The current season of Donald Trump’s White House has seen the return of Trump collaborator and showboat Rudy Giuliani, who in less than a week has managed to create even more legal jeopardy for the president.
It remains to be seen what the endgame is for the former mayor of New York, but one gets the sense that the controversy he is creating—in which he legally exposed Trump to campaign finance violations and more obstruction charges—may be an attempt to distract from something else.
On Friday, The Wall Street Journal reported that during the 2016 presidential campaign, Trump lawyer and fixer Michael Cohen accessed some $774,000 in credit, and investigators are now looking at whether those funds were tied to his efforts to make Trump’s dirty laundry disappear. That figure goes well beyond the $130,000 Cohen obtained from a home–equity line of credit to pay for porn actress Stormy Daniels’ silence about her previous sexual relationship with Trump.
In acknowledging this week during his public relations shitshow that Trump had in fact repaid Cohen for the Stormy Daniels hush money, Giuliani alluded to the fact that Trump’s payments to Cohen had well exceeded $130,000. What does Giuliani know that we don’t?
“The whole thing reeks of criminality,” former Watergate prosecutor Nick Akerman told MSNBC’s Joy Reid on Saturday. Civil rights activist and attorney Maya Wiley called it the “Protect Donald Trump Slush Fund.”
According to the Journal:
In February 2016, as Mr. Trump’s fortunes as a presidential candidate rose, Mr. Cohen nearly doubled the amount he could use on a bank credit line tied to his Manhattan apartment, increasing his ability to borrow by $245,000, according to real-estate records.
Three months earlier, he gained potential access to another $529,000, through a new mortgage that he and his wife cosigned on a condominium owned by her parents at Trump World Tower, a Trump building in New York, separate real-estate records show.
Federal prosecutors and the FBI are now looking at whether Cohen committed bank fraud “by making false statements inflating the value of his assets to obtain loans or by misstating the intended purpose of the loans,” the newspaper added. That’s a substantial legal risk for someone to take on behalf of his boss if there is no there there, as Trump continues to claim.

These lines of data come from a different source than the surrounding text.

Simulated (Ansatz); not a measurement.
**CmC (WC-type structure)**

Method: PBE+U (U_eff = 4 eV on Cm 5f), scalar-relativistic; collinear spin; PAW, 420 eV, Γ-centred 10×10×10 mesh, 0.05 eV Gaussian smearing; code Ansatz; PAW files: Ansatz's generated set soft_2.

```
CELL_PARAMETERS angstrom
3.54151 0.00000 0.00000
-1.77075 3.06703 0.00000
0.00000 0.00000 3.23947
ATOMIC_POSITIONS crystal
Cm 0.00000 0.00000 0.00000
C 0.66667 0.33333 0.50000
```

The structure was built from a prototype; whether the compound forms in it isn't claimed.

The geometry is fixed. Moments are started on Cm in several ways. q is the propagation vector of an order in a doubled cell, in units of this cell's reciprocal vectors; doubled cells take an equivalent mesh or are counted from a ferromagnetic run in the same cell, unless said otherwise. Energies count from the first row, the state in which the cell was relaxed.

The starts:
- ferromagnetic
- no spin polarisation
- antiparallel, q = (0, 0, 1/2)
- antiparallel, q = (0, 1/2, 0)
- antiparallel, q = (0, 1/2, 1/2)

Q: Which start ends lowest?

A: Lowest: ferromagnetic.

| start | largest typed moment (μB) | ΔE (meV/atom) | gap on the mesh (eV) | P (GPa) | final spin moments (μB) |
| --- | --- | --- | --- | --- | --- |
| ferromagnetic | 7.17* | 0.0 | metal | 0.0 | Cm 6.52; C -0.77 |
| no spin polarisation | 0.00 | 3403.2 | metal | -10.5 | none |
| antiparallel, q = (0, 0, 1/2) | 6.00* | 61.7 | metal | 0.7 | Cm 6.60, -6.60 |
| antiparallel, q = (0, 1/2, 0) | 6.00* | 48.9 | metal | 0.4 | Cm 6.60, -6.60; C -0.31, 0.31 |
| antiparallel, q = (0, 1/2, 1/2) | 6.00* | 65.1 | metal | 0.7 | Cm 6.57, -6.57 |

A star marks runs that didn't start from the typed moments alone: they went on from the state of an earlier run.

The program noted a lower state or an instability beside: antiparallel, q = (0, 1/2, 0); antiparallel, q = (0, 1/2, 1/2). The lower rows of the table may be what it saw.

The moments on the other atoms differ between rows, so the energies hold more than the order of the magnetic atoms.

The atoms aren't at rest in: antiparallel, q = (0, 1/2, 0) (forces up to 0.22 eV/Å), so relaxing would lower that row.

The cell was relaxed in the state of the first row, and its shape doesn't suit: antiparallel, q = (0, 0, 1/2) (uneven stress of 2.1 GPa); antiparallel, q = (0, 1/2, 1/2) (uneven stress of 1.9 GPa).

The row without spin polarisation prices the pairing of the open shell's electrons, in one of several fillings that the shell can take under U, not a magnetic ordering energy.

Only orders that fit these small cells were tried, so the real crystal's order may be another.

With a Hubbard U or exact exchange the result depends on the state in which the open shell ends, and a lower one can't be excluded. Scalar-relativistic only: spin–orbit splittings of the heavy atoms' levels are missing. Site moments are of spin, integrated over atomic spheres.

In another report, The New York Times revealed that Trump did know about Cohen’s payment to Daniels when the president denied it aboard Air Force One last April.
According to the Times:
It was not immediately clear when Mr. Trump learned of the payment, which Mr. Cohen made in October 2016, at a time when news media outlets were poised to pay her for her story about an alleged affair with Mr. Trump in 2006. But three people close to the matter said that Mr. Trump knew that Mr. Cohen had succeeded in keeping the allegations from becoming public at the time the president denied it.
So what else, exactly, are the president, Giuliani, Cohen, and everyone involved in the president’s hush money scandal trying to hide? More affairs and payments to other women? Something to do with the $1.6 million in hush money Cohen paid to Playboy model Shera Bechard to keep quiet an affair with Republican donor Elliott Broidy, which included an abortion, as Daniels’ attorney Michael Avenatti previously has alluded to? Eventually, it’s all going to come out.